Re: Strange pager (less, more) behavior



Kasper Dupont
<97619472400731189722@xxxxxxxxxxxxxxxxxxxxxxxxxxxxxxxxxxxxxxx> writes:

Dave Ulrick wrote:

Hi,

Presently, I'm developing a set of C programs that run via the command
line and exclusively use standard C library stream I/O: fopen, fputs,
fprintf, fclose, etc.. As a convenience to the user, I allow many of
the output files to be defaulted to stdout or stderr. For instance,
a message log file might default to stderr. My file open logic for
such files amounts to something like this:

FILE *f;
char *filename;

if (!filename || strcmp (filename, "-") == 0)
f = stdout;
else
f = fopen (filename, "w");

In such a manner, my programs frequently assign stdout and stderr
to program-defined FILE pointers, but I _never_ assign values to
stdout or stderr, and I never use freopen. As far as I've been able
to tell from C programming books and the Internet, my use of
stdout and stderr is legitimate.

That is a perfectly valid way to use stdout. But then you'd
have to look on filename again to figure out if you need to
call fclose. Or you could just compare the pointers:
if (f != stdout) fclose(f);

Closing stdout is fine, and the correct thing to do in this case. If
you do not close it, you have no chance of detecting errors in the
final buffer flush. There is no reason for not closing
stdin/out/err. They are all closed automatically on program exit
anyway, so there is no externally visible difference.
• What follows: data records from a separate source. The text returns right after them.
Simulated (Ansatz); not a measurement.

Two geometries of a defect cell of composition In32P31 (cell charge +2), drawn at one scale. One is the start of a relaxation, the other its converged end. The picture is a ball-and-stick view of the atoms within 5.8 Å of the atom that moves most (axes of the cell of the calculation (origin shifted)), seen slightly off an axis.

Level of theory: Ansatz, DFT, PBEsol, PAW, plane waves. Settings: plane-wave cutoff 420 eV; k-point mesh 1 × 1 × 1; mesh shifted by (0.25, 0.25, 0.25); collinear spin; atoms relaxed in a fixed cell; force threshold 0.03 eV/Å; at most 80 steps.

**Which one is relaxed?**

However, I've noticed on my Linux 2.6.9 (and above) PCs that at
least some of my programs sometimes gets involved in a rather strange
bit of (mis)behavior when I pipe its output to a pager such as 'less'
or 'more'. When I do this, my command line looks something like
this:

$ ./myprogram 2>&1 | less

99.44% of the time, this works perfectly, but every once in a while,
the pager doesn't appear. Instead, 'bash' gives me these messages:

[1]+ Stopped ./myprogram 2>&1 | less

as though I'd pressed Ctrl-Z to stop the pipeline even though I've not
pressed any such key. 'ps auxw' reveals that my program has completed

This sounds a bit strange. When you say it happens with
grep do you mean something like
./myprogram 2>&1 | grep foobar | less
or is it a command line not even involving your own program?

I've seen this happen on occasion as well. It's rare enough that I
haven't tried to figure out why it happens, and I've not been able to
spot any pattern. AFAIK, I've never run any of the OP's programs.

--
Måns Rullgård
mru@xxxxxxxxxxxxx
.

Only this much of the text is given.